Improved Nonlinear Transform Source-Channel Coding to Catalyze Semantic Communications

Sixian Wang,Jincheng Dai,Xiaoqi Qin,Zhongwei Si,Kai Niu,Ping Zhang
2023-08-18
Abstract:Recent deep learning methods have led to increased interest in solving high-efficiency end-to-end transmission problems. These methods, we call nonlinear transform source-channel coding (NTSCC), extract the semantic latent features of source signal, and learn entropy model to guide the joint source-channel coding with variable rate to transmit latent features over wireless channels. In this paper, we propose a comprehensive framework for improving NTSCC, thereby higher system coding gain, better model versatility, and more flexible adaptation strategy aligned with semantic guidance are all achieved. This new sophisticated NTSCC model is now ready to support large-size data interaction in emerging XR, which catalyzes the application of semantic communications. Specifically, we propose three useful improvement approaches. First, we introduce a contextual entropy model to better capture the spatial correlations among the semantic latent features, thereby more accurate rate allocation and contextual joint source-channel coding are developed accordingly to enable higher coding gain. On that basis, we further propose response network architectures to formulate versatile NTSCC, i.e., once-trained model supports various rates and channel states that benefits the practical deployment. Following this, we propose an online latent feature editing method to enable more flexible coding rate control aligned with some specific semantic guidance. By comprehensively applying the above three improvement methods for NTSCC, a deployment-friendly semantic coded transmission system stands out finally. Our improved NTSCC system has been experimentally verified to achieve considerable bandwidth saving versus the state-of-the-art engineered VTM + 5G LDPC coded transmission system with lower processing latency.
Signal Processing,Multimedia
What problem does this paper attempt to address?

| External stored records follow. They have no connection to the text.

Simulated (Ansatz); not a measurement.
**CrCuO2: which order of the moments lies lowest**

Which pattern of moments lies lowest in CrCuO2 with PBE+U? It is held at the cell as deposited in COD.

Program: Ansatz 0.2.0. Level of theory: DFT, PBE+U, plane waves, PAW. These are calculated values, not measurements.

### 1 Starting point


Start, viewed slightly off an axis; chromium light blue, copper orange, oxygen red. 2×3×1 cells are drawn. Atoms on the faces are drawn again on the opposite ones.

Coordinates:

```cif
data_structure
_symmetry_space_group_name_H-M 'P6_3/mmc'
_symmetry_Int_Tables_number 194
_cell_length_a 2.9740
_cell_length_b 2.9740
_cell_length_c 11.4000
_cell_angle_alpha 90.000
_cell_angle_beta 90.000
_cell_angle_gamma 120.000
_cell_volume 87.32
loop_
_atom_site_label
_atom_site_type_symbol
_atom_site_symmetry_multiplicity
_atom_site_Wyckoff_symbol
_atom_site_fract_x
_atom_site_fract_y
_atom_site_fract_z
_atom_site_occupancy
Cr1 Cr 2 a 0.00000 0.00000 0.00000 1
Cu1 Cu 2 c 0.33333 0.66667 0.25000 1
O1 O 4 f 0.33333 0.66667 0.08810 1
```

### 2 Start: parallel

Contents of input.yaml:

The paper aims to address the issues faced by current wireless transmission systems when dealing with large-scale data transmission and emerging applications, particularly the key challenges faced by Nonlinear Transform Source-Channel Coding (NTSCC) in practical deployment: 1. **Correlation Modeling**: Existing NTSCC models are inadequate in handling spatial redundancy in images or videos, leading to an inability to fully utilize the correlation between semantic features for more efficient bandwidth allocation. To address this, the paper proposes the introduction of a context model to better capture these correlations and achieve more accurate rate allocation. 2. **Model Compatibility**: The current NTSCC framework requires multiple models to be trained separately for different bandwidth ratios and channel conditions, which is highly inconvenient for practical deployment. The paper proposes a responsive network architecture that allows a single trained model to support a wide range of rate-distortion performance and different wireless channel conditions. 3. **Model Adaptability**: Although existing optimized NTSCC models perform well on the overall dataset, their performance on specific instances may be suboptimal because they only focus on the average low rate-distortion cost on the training set. Therefore, the paper further proposes an online editing method for semantic latent features, enabling the model to adaptively adjust based on the data characteristics and channel conditions of specific instances during the inference phase, thereby improving transmission efficiency. Through improvements in these three aspects, the paper aims to construct a semantic coding transmission system that is easy to deploy and suitable for emerging application scenarios such as Extended Reality (XR). Experimental results show that the improved NTSCC system outperforms existing advanced coding technologies in terms of transmission efficiency and processing delay.